Tour offers glimpse of historic homes
BY KARYN SPORY
Mt. Pleasant News
It’s one of Mt. Pleasant’s signifiers the holidays are just around the corner, the T.T.T. Annual Tour of Homes.
For many, the tour is a way to see some of the city’s most historic homes. For others, it’s a tradition in finding new ways to decorate their own homes for the holidays. That’s exactly how Betty Huston and Carol Klopfenstein, both of Winfield, view the tour. “We like to see all of the different decorations,” said Klopfenstein. The duo has been on the tour more years than they can count. “We use to say ‘now we can go home and decorate,” said Klopfenstein. “Now we just reminisce,” added Huston.
Marlene Reid, of New London, was excited to see the Gray house.
“I saw the house the last time it was on the tour, I was excited to see so many improvements,” she said.
The home, owned by Sara and Tim Gray, was built in 1867, and is located at 206 North Adams St. Both Sara and Tim, as well as their eldest son, Garett, were on hand to shed light on the home’s history. One of the most popular rooms of the tour was the “map room”. The room, which was originally designed as either a reading room or sewing room, is lined with pre-1945 National Geographic maps. “It’s not necessarily my cup of tea,” Sara tells a tour goer, “but we wouldn’t think of changing it. Everyone loves it.”
“Garett is very into WWII young adult fiction so, when he’s reading, if he doesn’t know where something is, he comes in here and finds it,” she said.
The first time the Gray’s were on the tour was either eight or 10 years ago, depending on if you’re asking Sara or Tim.
“We showed it before we started working on it,” said Tim. “It makes you pretty proud of the work you’ve done. All of the bruises and bumps you’ve gotten through the course of remodeling your home,” he said of showing off the home’s renovations.
Sara said the couple’s philosophy is to do the work right the first time. “We concentrate on doing things right. If we can’t afford to do a renovation the correct way, we wait until we have the money saved,” she said.
Sara said the renovations they’ve done have led to some stories, but it’s also helped them discover more and more of the home’s history.
“We had the original widows taken out and put Pella windows in and we found, wedged in behind the window, a pair of spectacles,” she told a crowd in the map room. “They were from 1867. The contractor must have taken them off and set them down and they’ve been in there since 1867.”
Another historical house on the tour was that of Emilie and David Glass. The 160-year-old home, called Somerset came into the Glass family by way of Emilie’s grandparents, ML and Suzanne Dickson who purchased and then renovated the home in the 1940s.

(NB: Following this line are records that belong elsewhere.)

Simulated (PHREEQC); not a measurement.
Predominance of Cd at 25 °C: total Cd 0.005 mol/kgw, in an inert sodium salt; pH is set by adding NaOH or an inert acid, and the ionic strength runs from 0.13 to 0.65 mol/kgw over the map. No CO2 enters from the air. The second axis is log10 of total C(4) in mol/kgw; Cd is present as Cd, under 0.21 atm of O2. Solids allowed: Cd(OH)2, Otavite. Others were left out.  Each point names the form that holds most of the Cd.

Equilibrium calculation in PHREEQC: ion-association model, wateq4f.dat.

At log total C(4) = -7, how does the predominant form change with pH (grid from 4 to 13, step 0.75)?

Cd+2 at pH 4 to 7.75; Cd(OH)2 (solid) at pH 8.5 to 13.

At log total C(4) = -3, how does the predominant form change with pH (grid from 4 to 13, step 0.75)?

“Living here makes me appreciate my grandmother’s creativity. And it makes me feel close to my grandfather, I miss him,” said Emilie.
The Glass’ daughter will be the fifth-generation to live in the home.
Interestingly enough, Emilie’s grandmother, Susanne, not only lived in Somerset, but also in another home being featured on this year’s tour. Suzanne Dickerson’s father owned the Brazelton and as a child, she grew up there.
Although the Brazelton was not decorated for the holidays, some guests saw a bit of wintery flare in the historic building. Each apartment at the Brazelton is a bit like a snowflake, each is a bit different and unique, Anita Hampton, of Mt. Pleasant, pointed out.
“It’s amazing how they optimized the space and cut out so many different configurations,” she said.
Hampton said her favorite part of the Bazelton apartments were the large, historic windows and the amount of natural light the apartments would receive.
Those looking for holiday decorating ideas looked no further than the homes of Danielle and Nathan Scott and Sheila and Gary Allender.
The Scott home let adults step into the world of Dr. Seuss as the home was decorated like Whoville. “We grew up with Dr. Seuss, we wanted whimsical and bright colors,” said Danielle. Danielle began working on the designs about a year ago. “I had a vision of what I wanted and we put it together,” she said.
The end result had guests gasping and saying “this is so cute!”
Last, but certainly not least on the tour was the Allender home. Sheila Allender’s home was bursting with holiday cheer. “This is how I decorate every year,” she said when asked if she had stepped up her holiday game for the tour. “Everything here is what I use every year, we just change it up to make it look different.”
Allender said she was thrilled to show her house and share some of her inspiration during the most festive time of the year.
The tour, which is presented by T.T.T. is the organizations main fundraiser. Funds from Sunday’s event will go towards helping to send girls to camp.